[Arm-netbook] "allwinner's A10" codenamed "sun4i crane", linux kernel v2.6.36 patch available
Bari Ari
bari at onelabs.com
Sun Nov 13 00:24:56 GMT 2011
On 11/12/2011 06:01 PM, Luke Kenneth Casson Leighton wrote:
> yyeeess... but all ARM hardware init is utterly and completely
> different from every other ARM hardware unit. multiply that
> accumulatively by 650 licensees over a 20+ year period and escalating
> and you start to appreciate that there is absolutely no chance in hell
> of finding large swathes of common ground [but there *may* be some
> small ones].
>
> even attempts made by ARM *themselves* to provide "common ground" -
> for example in the form of adding PCI-like / USB-like dynamic
> identifiers in the AHB specification, were completely and utterly
> ignored by the majority of ARM licensees and, worse, mis-implemented
> by many more!
>
> the problem is that, unlike in the x86 world where they *have* to
> comply to standards [beyond the IC and the IC manufacturer's control],
> ARM SoC vendors are entirely at liberty to make a complete dog's
> dinner, violate every single rule and standard and _still_ make some
> money selling the chip!
Yes, it's been interesting and sad working with ARM since Acorn and
watching this mess develop with peripherals and I/O.
>
>
> btw please don't mention u-boot as a "solution" :)
>
> u-boot is a god-awful mess that should never have been brought into
> existence. it comprises half-baked versions of linux device driver
> code on top of _multiple_ flavours of part and full libc6 support
> *combined* into the same dog's dinner package.
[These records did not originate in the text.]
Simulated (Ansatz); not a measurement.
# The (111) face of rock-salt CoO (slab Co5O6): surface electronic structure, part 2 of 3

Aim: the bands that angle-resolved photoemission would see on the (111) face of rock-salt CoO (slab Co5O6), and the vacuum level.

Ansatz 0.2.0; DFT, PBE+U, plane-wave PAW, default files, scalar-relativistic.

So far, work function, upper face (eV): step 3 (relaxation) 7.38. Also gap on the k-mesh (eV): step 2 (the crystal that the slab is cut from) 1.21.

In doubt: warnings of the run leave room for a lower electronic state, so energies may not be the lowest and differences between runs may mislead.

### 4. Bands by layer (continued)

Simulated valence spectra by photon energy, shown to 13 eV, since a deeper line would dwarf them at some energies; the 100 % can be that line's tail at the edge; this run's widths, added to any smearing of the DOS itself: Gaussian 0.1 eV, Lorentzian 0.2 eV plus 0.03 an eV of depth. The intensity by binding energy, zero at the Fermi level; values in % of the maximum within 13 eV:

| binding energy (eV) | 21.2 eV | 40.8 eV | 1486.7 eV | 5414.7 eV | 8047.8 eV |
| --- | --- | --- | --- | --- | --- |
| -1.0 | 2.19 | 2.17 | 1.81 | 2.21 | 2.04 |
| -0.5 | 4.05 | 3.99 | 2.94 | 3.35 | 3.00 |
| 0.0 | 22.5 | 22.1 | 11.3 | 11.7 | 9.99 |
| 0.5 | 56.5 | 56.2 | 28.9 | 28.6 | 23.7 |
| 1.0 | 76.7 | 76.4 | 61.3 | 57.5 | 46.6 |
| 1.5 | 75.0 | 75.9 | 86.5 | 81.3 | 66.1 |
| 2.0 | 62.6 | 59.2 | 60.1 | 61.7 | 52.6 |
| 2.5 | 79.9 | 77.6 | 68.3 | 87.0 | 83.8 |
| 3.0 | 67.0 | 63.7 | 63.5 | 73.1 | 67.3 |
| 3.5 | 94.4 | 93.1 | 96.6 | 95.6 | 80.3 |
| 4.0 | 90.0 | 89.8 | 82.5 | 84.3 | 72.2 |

Sure it's not greatest. There have been afew projects that actually
stripped it down and cleaned it up a bit. The point is that vendors
could easily modify it and be running a system in hours or days but
choose to start from scratch just to keep their hardware locked down or
include malware.
>
> in the ARM world, it's actually infinitely better to place the linux
> kernel itself as the boot-loader, run a tiny initrd for the dedicated
> purpose of presenting a choice of options to boot, and then using
> kexec to load up a new (or even the exact same) kernel, a new initrd
> and to go from there. i know of at least two projects which have
> successfully used this trick. it would be great if someone used it to
> start up grub2 on ARM, but that may actually prove to be unnecessary.
>
> at least with kexec you don't have the god-awful mess x 2 to maintain.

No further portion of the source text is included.